3K views 18 replies 4 participants last post by  CatSkinner 
#1 ·
So, the fuel level sender in my LTD was toast and I bought a replacement. Upon installation of the replacement and securing the retainer ring, one of the flanges on the tank bent out of shape (flange towards the bottom of the opening). So now the pickup/sender isn't seated against the tank and putting more than a half tank in causes gas to leak onto the ground. I ultimately plan to replace the tank as there is some damage to it, but in the meantime I need a way to close this up. I've thought of a couple fixes, but not sure how they are...

1) Try to bend the flange back into place. Not certain about that since it bent out of shape to begin with, it might bend out of shape again as soon as the retainer ring is reinstalled.
2) Find some kind of small hooks to secure to the exterior of the tank to either side of the opening. Use them to strap down the pickup tube flush against the opening and then seal it with something like Seal-All to prevent further leaks.

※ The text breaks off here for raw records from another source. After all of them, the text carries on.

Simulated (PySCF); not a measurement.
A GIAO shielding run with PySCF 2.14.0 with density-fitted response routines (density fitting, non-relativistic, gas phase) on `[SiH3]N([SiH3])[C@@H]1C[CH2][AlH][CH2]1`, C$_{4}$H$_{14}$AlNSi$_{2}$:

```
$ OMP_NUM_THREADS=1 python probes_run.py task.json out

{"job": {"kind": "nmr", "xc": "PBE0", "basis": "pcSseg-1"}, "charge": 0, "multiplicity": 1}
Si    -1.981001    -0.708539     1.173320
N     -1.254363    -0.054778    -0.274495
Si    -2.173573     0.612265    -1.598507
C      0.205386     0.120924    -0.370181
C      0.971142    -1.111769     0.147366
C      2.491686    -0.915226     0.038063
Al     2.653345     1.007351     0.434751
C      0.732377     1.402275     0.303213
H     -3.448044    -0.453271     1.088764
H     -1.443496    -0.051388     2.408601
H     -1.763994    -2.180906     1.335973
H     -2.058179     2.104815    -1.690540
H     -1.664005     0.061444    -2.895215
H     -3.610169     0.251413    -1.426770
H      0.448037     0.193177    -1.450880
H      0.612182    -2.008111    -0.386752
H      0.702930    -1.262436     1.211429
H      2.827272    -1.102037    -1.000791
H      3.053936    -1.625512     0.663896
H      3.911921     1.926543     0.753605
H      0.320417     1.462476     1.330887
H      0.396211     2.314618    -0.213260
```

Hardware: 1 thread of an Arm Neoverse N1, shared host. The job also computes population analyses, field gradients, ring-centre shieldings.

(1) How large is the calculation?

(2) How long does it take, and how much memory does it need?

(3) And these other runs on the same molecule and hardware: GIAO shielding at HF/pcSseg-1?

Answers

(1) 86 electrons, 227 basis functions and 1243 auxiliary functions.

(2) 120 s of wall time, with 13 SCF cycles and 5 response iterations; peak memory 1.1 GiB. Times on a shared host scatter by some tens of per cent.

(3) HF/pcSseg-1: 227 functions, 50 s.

I'm not certain either of these is the best way to go, so I'm open to suggestions.
 
#3 ·
That's probably what I'll end up trying first. With any luck, I can get it done this weekend without interruption. And if it works, I can get to work on fixing my Buick, too. Interesting how a 38 year old Ford wagon is actually in a lot better shape than a 15 year old Buick...
 
#4 ·
Turns out it wasn't bent. When I removed the retainer ring, I was able to see that the ring just happened to pop out without bending the flange. I used more caution installing it again and now it's firmly seated and no longer leaking. However, after filling the tank to verify it sealed correctly, I noticed something goofy with the fuel gauge:



The tank was completely filled at this moment with nothing leaking.
 
#5 ·
Might be the float isn't calibrated to your tank. My 73 Ranger tank never reads full and the previous owner warned me never to trust it below a quarter. I just learned to live with it as I've been too lazy to drop the tank to figure it out further.
 
#6 ·
Quite possible. Going to contact the merchant to see if there's anything they recommend. In the meantime going to see what effect driving around has, and pay better attention to the level the next time I fill the tank, see if maybe it just doesn't rise as far as it should.
 
#10 ·
An expression meaning to do something you may regret. I've heard where people had a lot of luck with them and others where they still weren't quite right. I only mention it as I went looking for a source for an OEM designed sending unit for your car and really didn't see any.
 
#15 ·
Ok, sorry to resurrect the thread, but this is still bugging me, and want to get on the right track before I make myself ill breathing in gasoline vapors again.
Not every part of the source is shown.